First stop was Seeds and Dried Fruit Meir (62 Jerusalem Blvd., 011-972-3-682- 2305), a 50-year-old, third-generation operation. Danny Azulay, 60, says, ``Whatever you see here, it is all made by us,'' as he waves his hand toward bins of freshly-ground spices, fruit leathers, just-roasted nuts and fava beans. Azulay showed us how he produces a dry-roasted bitter almond. The three-day process starts with apricot pits he imports from Turkey. (It's not a true almond, but it approximates the flavor). Getting a few bags to take home felt like a score.

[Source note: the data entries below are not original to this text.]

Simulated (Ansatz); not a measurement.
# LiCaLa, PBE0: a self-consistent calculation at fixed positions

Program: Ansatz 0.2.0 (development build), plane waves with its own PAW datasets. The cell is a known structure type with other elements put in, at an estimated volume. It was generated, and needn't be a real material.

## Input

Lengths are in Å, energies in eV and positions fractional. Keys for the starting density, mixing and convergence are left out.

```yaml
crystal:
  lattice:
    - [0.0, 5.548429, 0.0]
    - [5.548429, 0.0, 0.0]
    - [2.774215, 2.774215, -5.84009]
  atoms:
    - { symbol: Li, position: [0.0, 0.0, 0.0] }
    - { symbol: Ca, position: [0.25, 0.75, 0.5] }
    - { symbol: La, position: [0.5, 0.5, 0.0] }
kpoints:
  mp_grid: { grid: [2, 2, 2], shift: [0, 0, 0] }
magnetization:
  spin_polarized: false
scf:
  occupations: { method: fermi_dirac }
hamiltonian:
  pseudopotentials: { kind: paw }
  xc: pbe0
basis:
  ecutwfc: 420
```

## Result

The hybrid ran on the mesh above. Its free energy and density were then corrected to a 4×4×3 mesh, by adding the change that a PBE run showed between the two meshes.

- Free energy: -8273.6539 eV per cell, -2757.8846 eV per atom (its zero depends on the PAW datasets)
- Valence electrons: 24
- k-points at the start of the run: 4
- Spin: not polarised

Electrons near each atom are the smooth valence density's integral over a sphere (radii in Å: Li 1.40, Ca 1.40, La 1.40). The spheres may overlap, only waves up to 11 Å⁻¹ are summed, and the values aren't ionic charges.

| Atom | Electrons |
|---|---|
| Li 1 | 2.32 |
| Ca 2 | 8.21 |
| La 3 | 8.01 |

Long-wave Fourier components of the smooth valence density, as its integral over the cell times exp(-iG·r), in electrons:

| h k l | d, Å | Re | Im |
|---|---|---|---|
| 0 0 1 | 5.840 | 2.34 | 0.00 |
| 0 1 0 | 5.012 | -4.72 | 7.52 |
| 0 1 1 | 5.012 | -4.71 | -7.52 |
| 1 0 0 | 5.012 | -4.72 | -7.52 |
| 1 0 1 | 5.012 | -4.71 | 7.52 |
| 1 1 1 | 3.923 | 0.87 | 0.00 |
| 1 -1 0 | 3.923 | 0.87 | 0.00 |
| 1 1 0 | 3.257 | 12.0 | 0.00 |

Just down the street at a modest, open-counter storefront (94 Jerusalem Blvd.), Shlomi Levi, 33, handed us small cups of malabi, a cool milky pudding thickened with cornstarch and topped with a subtle rose-water syrup. The family recipe is Bulgarian, closely held and the best of the versions I tried during my culinary reverie in Israel.
A few steps in the other direction took us to Ravi and Avner's Balkan deli (70 Jerusalem Blvd., 011-972-3-682-9236). The narrow shop is crammed with shelves of canned and bottled goods. In the cases are several varieties of house-made Bulgarian cheeses, pickled and whole smoked fish, and an impressive case full of freshly made salads; on the day we were there, we counted 15 kinds of eggplant salads alone.
Last stop: a 35-year-old kosher bakery and cafe named Leon (11 Oley Zion St., 011-972-3-683-3123) that sells frozen sheets of phyllo dough. Danny Buena, 45, is one of three brothers in the family business. He showed us fresh sheets made with canola oil, water, salt and flour. It was easy to see why Gur makes a special trip to buy them. Held up against the afternoon sunlight, a single sheet had texture and a little heft. ``We make it thicker so it's easier to work with,'' Buena said. The dough is used in the cafe's savory and sweet pastries called burekas, and it bakes up delightfully crisp.
I was wishing the plane ride home had cold storage.